Analysis Proof: Looking for Help with Rudin's Book

[bedi]

I'm going to be a math major soon, so I'm trying to learn analysis, proofs and some set theory too. Recently I started to read Rudin's analysis book and there is a question that I tried to solve(prove?). I think my proof is wrong or not complete, could you correct me please? http://pdfcast.org/pdf/proof-5

 

[micromass]

I think there's a type. You typed that if x and r are rational, then x+r is irrational. This is of course false. Did you mean to say that if r is rational (and nonzero) and x is irrational, then x+r is irrational??

Let's assume you meant that.

I'm not going to say your proof is wrong, but it's very weird. First of all, you spend your entire time proving that x+r is in $\mathbb{R}$. I really don't see the point of this.

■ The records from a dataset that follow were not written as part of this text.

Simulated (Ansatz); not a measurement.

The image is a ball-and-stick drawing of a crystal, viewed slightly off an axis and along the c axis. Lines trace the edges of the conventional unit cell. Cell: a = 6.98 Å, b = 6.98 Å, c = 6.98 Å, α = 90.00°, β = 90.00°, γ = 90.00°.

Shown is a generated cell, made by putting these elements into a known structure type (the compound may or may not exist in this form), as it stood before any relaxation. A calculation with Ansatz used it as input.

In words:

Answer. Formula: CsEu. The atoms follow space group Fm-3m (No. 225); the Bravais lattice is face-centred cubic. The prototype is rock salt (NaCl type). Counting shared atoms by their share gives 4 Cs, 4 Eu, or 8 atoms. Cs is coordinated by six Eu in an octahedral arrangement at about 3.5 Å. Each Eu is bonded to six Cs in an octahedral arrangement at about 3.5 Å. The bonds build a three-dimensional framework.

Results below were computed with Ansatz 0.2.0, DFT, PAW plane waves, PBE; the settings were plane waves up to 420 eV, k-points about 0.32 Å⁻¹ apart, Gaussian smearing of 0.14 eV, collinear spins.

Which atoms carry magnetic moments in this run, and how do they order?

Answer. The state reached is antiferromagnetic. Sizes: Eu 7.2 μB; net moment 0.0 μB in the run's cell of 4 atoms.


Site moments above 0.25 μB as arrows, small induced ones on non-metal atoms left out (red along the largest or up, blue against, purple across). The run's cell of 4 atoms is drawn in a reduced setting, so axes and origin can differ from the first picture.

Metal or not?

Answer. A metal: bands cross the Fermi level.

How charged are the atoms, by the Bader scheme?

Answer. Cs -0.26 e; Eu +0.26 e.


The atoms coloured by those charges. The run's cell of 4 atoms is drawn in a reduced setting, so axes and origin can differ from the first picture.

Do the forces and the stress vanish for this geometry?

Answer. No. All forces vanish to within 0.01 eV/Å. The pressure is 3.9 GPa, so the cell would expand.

And in the last line, you say "But since $x\notin \mathbb{Q}$, $x+r\notin\mathbb{Q}$ also". But this sentence is exactly what they asked you to prove! You should elaborate a bit on why this is true.

 

[bedi]

Ah, yes it's a typo. Thank you very much...

 

[jgens]

One quick comment: For set minus, you should write either $\mathbb{R} \setminus \mathbb{Q}$ or $\mathbb{R}-\mathbb{Q}$ instead of $\mathbb{R}/\mathbb{Q}$.

 

[bedi]

Yes I know but I'm new to latex and couldn't figure out how to use math tools yet

 

[jgens]

Yes I know but I'm new to latex and couldn't figure out how to use math tools yet

I see. Just use the "\setminus" command to get the slash facing the proper way.

 

[mathphys2]

You could use the contrapositive. The contrapositive of "A implies B" is "not B implies not A". The contrapositive is logically equivalent to the original statement.
Statement A:
R is rational AND X is irrational

Statement B:
RX is irrationalProof:
Suppose not B. So RX is rational. Assume (towards contradiction) that A is true. R must be rational also.
We can write:
RX=N1/N2.
R=N3/N4. (Notation: Let "N#" variables be integers.)

So,
X=RX/R
X=(N1/N2)/(N3/N4)=(N1*N4)/(N2*N3).
Thus, X is rational.

This contradicts A. Thus, A is false. We have shown Not B => Not A. Therefore, A => B.

The proof is very similar with R+X. The only real difference is in the italicized region.

Hope this helps.